The project brings together the province of Groningen, the Land of Niedersachsen, the city of Bremen, infrastructure managers ProRail and DB Netz, and the Dutch Ministry of Infrastructure & Water Management, backed by an €8·3m EU grant awarded in 2015.

Its aims include ‘effectively eliminating physical border limitations’, but the damage to the bridge has required the cross-border leg of services to be replaced by buses.

Replacement of the bridge will be a major task, and construction of large swing bridges is now relatively rare. Complicating the plans, a shipbuilding company is keen for the replacement bridge to have a wider span, enabling it to build larger cruise ships at its upstream yard. The shipyard is significant local employer, but concerns have been raised that the additional cost of building a wider bridge rather than a like-for-like replacement could be construed as state aid.

Wunderline now hopes that the bridge could be replaced by 2024, and points to the steady ridership which has been seen despite the use of replacement buses as evidence of high potential demand for an improved rail service.

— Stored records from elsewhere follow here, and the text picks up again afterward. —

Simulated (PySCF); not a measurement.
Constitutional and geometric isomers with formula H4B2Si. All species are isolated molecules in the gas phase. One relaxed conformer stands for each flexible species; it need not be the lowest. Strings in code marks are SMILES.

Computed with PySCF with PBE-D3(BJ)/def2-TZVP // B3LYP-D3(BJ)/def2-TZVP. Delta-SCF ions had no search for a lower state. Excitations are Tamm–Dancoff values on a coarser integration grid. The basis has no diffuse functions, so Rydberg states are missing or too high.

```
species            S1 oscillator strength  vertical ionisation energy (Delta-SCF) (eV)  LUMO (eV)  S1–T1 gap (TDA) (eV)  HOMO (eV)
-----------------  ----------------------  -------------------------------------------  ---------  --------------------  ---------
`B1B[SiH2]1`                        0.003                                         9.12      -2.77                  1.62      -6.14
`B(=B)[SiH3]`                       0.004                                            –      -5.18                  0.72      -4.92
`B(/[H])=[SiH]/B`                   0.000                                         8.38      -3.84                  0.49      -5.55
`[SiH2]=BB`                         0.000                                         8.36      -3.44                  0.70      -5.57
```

Short-term improvements which have already been agreed include a Groningen add-on for the Niedersachsen-Ticket and the opening of a DB information point in Groningen. As well as reinstating the bridge, Wunderline’s long-term ambitions include double-tracking, easing curves and signalling and platform modification works which would provide a journey time of just over 2 h between Groningen and Bremen from 2030, including a change of trains in Leer. There is a long-term ambition for through running, possible procured through a cross-border operating contract to be awarded jointly by Dutch and German regional authorities.

Wunderline’s studies have identified little potential to develop freight traffic on the route, and so its focus is on passenger services. Plans include improved door-to-door travel, particularly on the German section of the route.